Archive Tapes

Bradley W. Fisher brad at bradf.UUCP
Sat May 5 16:25:28 AEST 1990


In article <29490 at cup.portal.com>, Dante_A_Nicolello at cup.portal.com writes:
> I am having two problems with an Archive 60 meg Fastape.
> My setup:
>         25mhz 80386 w/cache
>         isc/386/ix 2.02
>         Adaptec SCSI adapter w/ scsi HD
> 
> Problem one:
>         Tape does not stream. It runs for about 3 seconds, stops.
> Then the HD reads more data, then the tapes rewinds a little and
> goes another 3 seconds and this repeats. This makes backing up take
> a long time. I have tried both tar and cpio. I noticed that if I
> make the buffer size in cpio 51200, it seems to write more data at
> a time. 
 
After playing around with some commercial backup packages lately, I 
have noticed and tried to solve this same puzzle myself. In fact I had 
made a post to the net about a month ago asking why it was that SCO XENIX
tape drivers were able to backup to tape so much faster than 386ix,Altos,
NCR, etc. Unfortunately, no one responded.

My own conclusions are basically what you were told ...

> Interactive tech support just told me to adjust the buffer size.

... things do revolve around the buffer size. As I understand it, this is 
the amount of data transferred from origin to ram before it is transferred
to the final destination. Also, as I understand it, this has been declared
by AT&T source license code to be 10k (or 20 - 512 byte blocks,hence the
usual blocking factor of 20) for tar. This was probably quite adequate for 
older start/stop reel and cartridge systems.

Various companies that have licensed the source to *NIX either have or have
not addressed this problem, and hacked the source for tar to increase the 
buffer size. It seems Interactive falls into the latter category. However,
SCO falls into the former ... their "blocking factor" of 20 *I beleive* is
really a multiple of ten ... and about 100k is being tranferred at a time.
With less stops for transfer of data this results in an overall rate increase.

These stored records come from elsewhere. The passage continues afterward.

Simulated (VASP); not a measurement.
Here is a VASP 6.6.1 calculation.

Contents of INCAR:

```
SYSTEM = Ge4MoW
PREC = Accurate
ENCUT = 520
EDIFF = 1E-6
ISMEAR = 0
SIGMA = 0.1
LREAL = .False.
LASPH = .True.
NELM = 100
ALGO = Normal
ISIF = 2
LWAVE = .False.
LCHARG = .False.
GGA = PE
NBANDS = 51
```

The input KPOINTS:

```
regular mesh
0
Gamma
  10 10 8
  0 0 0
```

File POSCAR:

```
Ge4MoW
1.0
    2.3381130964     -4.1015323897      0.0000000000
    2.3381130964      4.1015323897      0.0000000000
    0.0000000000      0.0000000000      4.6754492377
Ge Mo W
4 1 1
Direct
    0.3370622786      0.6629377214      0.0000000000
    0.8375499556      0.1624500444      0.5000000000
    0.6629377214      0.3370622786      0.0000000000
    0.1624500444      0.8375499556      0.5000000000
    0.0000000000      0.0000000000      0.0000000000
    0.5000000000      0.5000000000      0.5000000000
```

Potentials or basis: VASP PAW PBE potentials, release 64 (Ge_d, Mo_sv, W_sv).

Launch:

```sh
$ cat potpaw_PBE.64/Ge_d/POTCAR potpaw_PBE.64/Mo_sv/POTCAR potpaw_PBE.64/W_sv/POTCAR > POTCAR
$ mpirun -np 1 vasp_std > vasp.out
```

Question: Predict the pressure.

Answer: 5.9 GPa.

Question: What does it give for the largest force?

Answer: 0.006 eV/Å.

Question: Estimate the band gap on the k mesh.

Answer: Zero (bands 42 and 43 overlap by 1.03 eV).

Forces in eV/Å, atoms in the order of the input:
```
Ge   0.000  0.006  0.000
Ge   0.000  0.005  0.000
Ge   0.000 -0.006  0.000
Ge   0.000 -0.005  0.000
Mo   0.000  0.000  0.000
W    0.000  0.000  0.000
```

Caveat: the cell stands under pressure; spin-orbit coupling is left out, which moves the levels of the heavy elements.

> The question is, can it read from the disk and write to
> the tape concurrently?

Now for the clincher ... how do you keep it streaming? Well, going out to
tape(the slowest device in the picture) you would ideally fill one ram buffer
area with data from the disk and feed it to another ram buffer area (are we
talking pipes here?) that is in control of feeding the tape drive. I think 
from what I've read, that to be able to do this involves the use of "shared
memory", and in brief I've also been told "you can't do that with the Intel
achitecure". But I'm rapidly stepping out of bounds on my knowledge 
of how all this works ... perhaps a someone with a greater understanding 
of the "internals" could step in now and give us all a clearer picture.

> Problem two:
>         When the tape reaches the end of the cartridge, not the end of the
> current track, unix produces a "write() error" instead of prompting
> me to switch tapes.

In tar you'll need to use the "k" option to tell it the size of the media
you're using ... eg. tar cvbfk 20 /dev/rct0 60000 for a 60 mb tape under
SCO XENIX.

I'm just a wanna be UNIX guru (IJWBUG)               | Micro Maintenance, Inc.